Example of Adjusted NAV Calculation
The adjusted net asset value of a mutual fund investigates the relationship between the NAV of the mutual fund and a dividend payout. The net asset value of a mutual fund is adjusted according to the dividend payments, but this doesn’t have an impact on the performance of the mutual fund. Simply put, the adjusted NAV is the net asset value of the mutual fund adjusted for dividend payments.
The reason that the net asset value needs to be adjusted is because the NAV is reduced by an equivalent amount to the dividend. Therefore, if the net asset value is not adjusted, the calculated returns of the mutual fund will look lower, although they aren’t.
To illustrate how important it is to adjust the net asset value to the dividend payout, in the following scenarios we calculate the total return of the mutual fund with unadjusted and adjusted NAV.
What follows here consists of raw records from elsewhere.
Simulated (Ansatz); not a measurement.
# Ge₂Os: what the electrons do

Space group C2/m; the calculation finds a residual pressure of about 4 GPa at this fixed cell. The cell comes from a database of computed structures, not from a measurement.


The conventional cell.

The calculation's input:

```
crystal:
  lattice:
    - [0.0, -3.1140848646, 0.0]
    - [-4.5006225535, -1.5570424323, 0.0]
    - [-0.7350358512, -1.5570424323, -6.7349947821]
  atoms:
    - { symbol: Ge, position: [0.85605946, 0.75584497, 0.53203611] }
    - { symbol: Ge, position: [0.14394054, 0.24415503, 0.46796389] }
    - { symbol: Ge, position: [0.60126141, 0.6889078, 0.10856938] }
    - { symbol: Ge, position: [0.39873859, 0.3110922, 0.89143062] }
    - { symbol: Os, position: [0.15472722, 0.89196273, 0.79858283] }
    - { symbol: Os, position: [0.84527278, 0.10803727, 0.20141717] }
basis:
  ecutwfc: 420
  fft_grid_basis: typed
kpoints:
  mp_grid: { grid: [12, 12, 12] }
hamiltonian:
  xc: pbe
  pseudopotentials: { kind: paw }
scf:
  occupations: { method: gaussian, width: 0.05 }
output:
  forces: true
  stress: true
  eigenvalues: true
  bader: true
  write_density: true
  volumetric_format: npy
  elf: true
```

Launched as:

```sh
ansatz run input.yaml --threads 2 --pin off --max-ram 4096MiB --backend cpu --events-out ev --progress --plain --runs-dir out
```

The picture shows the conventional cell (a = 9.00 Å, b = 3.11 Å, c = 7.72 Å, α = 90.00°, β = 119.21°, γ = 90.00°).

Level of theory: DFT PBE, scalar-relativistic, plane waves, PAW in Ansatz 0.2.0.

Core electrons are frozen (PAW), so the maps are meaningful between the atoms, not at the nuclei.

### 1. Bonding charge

Scenario 1: unadjusted NAV
To calculate the total return of the mutual fund, we consider the increase in its net asset value, without any dividends or distributions to shareholders.
In the previous example, we have calculated that the net asset value is $84.6. We assume that this is the net asset value in the beginning of the fiscal year and that during the year the company has a dividend of $8 which is not distributed. We also assume that at the end of the fiscal year, the net asset value is $100.
By excluding the $8 dividend from the return calculations, we derive that the total return of the mutual fund is:
($100 - $84.6) / 100 = 15.4%
Scenario 2: adjusted NAV
With the same data, by including the $8 dividend in the return calculations, we derive that the total return of the mutual fund is:
($100+$8) - $84.6 / 100 = 23.4%
As already mentioned, by leaving the net asset value unadjusted to the dividend payout, the returns of the mutual fund seem lower, while, in fact, they are higher.